Decorum
Jonathan Hickman, words; Mike Huddleston, art
Image Comics, 2022

Above all else, Decorum is a grand world-building experience: similar to Hickman's series East of West, but even bigger. But the good news is that the reader does not have to be fully invested in the descriptions of the galactic sectors, the competing organizations (the Church of the Singularity and the Union of Frontier Worlds), or the many worlds in the story to follow the narrative. It's enough to understand the basic setup on the planet where the action takes place. For example, one of the earliest stories takes place on Daeldus, which was originally an entirely liquid world. Since terraforming it is still subject to tidal patterns, which causes its cities to constantly rearrange themselves.

This is the world where Neha (who is working as a courier) meets the deadly assassin Imogen. Neha is rough and literally unwashed, but Imogen sees potential in her and sponsors her entry into the Sisterhood of Man: the elite school for assassins where she was trained. Neha is clearly a poor fit--even surviving the training looks dicey at various points--but eventually, she graduates to training assassinations accompanied by Imogen. What she lacks in killing techniques she makes up for in spunk. As this is happening, there is also a parallel narrative involving a cosmic egg and a resurrection cycle. Both the Church and the Union want to control it.

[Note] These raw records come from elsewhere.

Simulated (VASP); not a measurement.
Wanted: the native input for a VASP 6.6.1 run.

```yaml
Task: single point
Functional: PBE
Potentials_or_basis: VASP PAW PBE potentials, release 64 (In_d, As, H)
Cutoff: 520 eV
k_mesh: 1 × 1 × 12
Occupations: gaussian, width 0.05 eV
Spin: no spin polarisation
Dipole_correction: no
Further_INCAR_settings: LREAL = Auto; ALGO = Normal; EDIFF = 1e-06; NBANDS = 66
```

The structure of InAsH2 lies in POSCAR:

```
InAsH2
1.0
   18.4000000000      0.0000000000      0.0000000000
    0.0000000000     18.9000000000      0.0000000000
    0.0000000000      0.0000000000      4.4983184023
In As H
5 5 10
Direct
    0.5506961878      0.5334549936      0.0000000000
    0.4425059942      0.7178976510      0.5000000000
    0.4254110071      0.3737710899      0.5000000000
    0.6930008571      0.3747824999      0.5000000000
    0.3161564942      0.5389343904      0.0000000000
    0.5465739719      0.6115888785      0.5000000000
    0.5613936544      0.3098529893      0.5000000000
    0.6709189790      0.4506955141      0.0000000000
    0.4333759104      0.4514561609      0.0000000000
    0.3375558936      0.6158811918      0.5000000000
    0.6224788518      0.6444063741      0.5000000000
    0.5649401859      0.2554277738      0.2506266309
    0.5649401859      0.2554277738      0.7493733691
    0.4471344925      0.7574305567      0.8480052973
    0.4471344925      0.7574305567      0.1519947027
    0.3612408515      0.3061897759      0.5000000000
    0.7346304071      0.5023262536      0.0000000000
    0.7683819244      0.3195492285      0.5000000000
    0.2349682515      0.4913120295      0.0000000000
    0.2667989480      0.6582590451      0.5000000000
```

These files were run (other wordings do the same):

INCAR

These two narrative threads come together when the Union hires the Sisterhood to either find the Egg unhatched, or bring them the dead body of the occupant if it has hatched. Imogen, Neha and the hatched creator of the God-A.I. have a different idea: they convince the Sisterhood to assault the robot world where God is located, so they can reprogram it. Things work out, in an especially surprising way for Neha, setting up the next chapter: Decorum and the Womanly Art of Empire.

It's a complicated, sprawling saga. But Mike Huddleston's stunning art absolutely sells it. The illustrations range from intimate character studies, to dynamic fight scenes, to big abstract cosmic events. Monochrome line drawings give way to shifting areas of color to lurid color sequences (this is especially true of cosmic events). All of it is absolutely beautiful, and the constant shifts in drawing and coloring techniques provide regular surprises for the reader. The collection ends with a large collection of terrific covers.